A senior Treasury Department official this week touted what he said has been a successful implementation of the price cap on Russian oil (see 2305190022), saying it has “struck at the heart of the Kremlin’s most important cash cow.” Eight months after the U.S. and allies announced the first cap on Russian crude oil, Russian energy is “trading at a significant discount” to other oil sources, and has significantly limited Moscow’s profits on each barrel, said Eric Van Nostrand, acting assistant secretary for economic policy.
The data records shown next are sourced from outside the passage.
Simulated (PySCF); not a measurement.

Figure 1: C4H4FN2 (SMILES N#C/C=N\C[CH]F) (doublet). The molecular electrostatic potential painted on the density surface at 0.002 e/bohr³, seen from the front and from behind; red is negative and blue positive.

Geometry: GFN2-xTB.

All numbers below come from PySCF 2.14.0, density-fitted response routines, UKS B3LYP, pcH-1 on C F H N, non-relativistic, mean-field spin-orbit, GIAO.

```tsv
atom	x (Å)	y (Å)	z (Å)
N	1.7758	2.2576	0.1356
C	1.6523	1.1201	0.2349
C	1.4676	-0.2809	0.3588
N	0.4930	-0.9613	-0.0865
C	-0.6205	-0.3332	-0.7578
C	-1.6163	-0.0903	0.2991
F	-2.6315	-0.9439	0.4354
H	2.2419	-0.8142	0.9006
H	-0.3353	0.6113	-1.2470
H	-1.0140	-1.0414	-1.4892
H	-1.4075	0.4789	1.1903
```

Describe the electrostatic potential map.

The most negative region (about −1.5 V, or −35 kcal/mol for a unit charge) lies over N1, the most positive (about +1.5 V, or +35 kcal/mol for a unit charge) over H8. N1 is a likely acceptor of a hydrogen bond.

Van Nostrand, speaking during an Aug. 3 U.K. conference, pointed to Russian finance ministry data that shows federal oil revenues for the first half of the year were nearly 50% lower than the previous year. And although Moscow has at times been able to sell above the various cap levels, he said, the country has had to invest in a “shadow fleet” or in its own insurance companies to do so, which has drawn funding away from its war in Ukraine.

He said the U.S. and its allies “come to this policy with humility and recognize these markets can change rapidly,” adding that Russia “will attempt to evade the price cap” (see 2304170033). Van Nostran said the price cap coalition is “vigilant in monitoring oil markets and the whole coalition remains focused on enforcing our sanctions.”

He also said the U.S. continues to “ramp up our efforts” to tackle Russia-related sanctions and export control evasion, “closing the loopholes in the international financial system that allow for key dual-use goods to continue to move into Russia.”